The architecture changed and the old measurement point is no longer the right one.
New failure modes need coverage.

Audit Trail

Every SLO change deserves an entry in a change log so that future reviewers can reconstruct intent:

1## SLO Change Log23### 2026-03-15: Payment API Availability45- **Previous**: 99.9% over 30-day rolling window6- **New**: 99.95% over 30-day rolling window7- **Justification**: 12 months of 99.97% actual performance; payment-flow criticality warrants tighter target.8- **Approved by**: [Product Owner], [Engineering Lead], [SRE Lead]

The audit trail is the antidote to the most common gaming pattern — quietly relaxing a target because the team is failing it — by making target changes visible and attributable.

Gotchas and Anti-Patterns

SLO Target Selection Pitfalls

The “number of nines” problem — setting 99.999% with no historical data or architectural support. Each nine costs exponentially more; unsupported targets create constant violation and team cynicism.
Measuring what’s easy, not what matters — starting from available metrics rather than user experience. CPU utilization is easy to measure but does not capture user-facing failures. Resist.
Too many SLOs — more than ~5 SLOs per service dilutes focus. Teams cannot prioritize when everything is an SLO; pick the SLIs that map to the user’s critical journeys.
Misaligned incentives — SLOs created without product involvement become engineering metrics disconnected from business value.

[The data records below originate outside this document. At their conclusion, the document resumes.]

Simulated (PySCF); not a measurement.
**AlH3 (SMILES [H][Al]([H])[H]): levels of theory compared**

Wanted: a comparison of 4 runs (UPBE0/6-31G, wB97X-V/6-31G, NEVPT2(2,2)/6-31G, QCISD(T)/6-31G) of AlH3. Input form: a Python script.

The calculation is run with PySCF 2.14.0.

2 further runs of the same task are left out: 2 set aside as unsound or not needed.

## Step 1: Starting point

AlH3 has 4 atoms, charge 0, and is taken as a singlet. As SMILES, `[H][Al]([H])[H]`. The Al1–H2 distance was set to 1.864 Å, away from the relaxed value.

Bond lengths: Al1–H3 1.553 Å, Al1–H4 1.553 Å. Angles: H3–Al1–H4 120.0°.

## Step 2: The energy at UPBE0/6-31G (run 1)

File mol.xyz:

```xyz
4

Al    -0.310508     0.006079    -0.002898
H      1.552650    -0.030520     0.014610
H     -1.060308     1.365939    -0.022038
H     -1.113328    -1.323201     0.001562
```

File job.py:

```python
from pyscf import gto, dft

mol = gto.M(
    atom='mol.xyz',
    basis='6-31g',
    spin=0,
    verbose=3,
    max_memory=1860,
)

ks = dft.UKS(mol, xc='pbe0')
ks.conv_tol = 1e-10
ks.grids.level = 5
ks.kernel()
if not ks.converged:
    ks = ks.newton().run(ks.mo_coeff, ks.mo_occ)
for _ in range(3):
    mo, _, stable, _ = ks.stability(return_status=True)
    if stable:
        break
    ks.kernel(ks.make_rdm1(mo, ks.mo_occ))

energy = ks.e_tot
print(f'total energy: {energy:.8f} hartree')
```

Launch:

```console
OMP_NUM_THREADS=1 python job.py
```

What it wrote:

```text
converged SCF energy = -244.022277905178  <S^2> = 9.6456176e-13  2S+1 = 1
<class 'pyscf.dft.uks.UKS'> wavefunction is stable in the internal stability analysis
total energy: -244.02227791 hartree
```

Low-Traffic Service Challenges

Statistical reliability requires sample size. With low volume, a single failure can torch the budget for the day:

Traffic level	P99 sample size	Minimum useful window
1,000 / day	10 events at P99	Weekly aggregation
10,000 / day	100 events at P99	Daily aggregation
1,000,000 / day	10,000 events at P99	Hourly aggregation

The SRE Workbook chapter on alerting calls this out explicitly and recommends:²

Synthetic monitoring — augment real traffic with probes from independent locations to raise the signal frequency.
Longer aggregation windows — weekly or monthly compliance periods if real traffic is sparse.
Minimum failure thresholds — require a minimum absolute error count (e.g., ≥10 failures) before alerting, so a single failed probe does not page.
Service consolidation — combine SLIs across related microservices that share a failure domain (e.g., the same database) into a single higher-level SLO.

Warning

If you have to use synthetic probes, mark them as a separate event class so you can audit them independently. Synthetic probes are notorious for failing for reasons unrelated to the service (probe network, monitoring deploy, expired credentials), and you may want the option to remove their failures from the budget calculation.²

Gaming SLOs

Common manipulation patterns to watch for:

Adjusting targets during difficult periods — the audit trail above is the structural defense.
Narrowing SLI scope to exclude problematic components — peer review the SLI definition, not just the target.
Manipulating measurement to inflate compliance — counting only health checks, excluding the slow endpoints, etc.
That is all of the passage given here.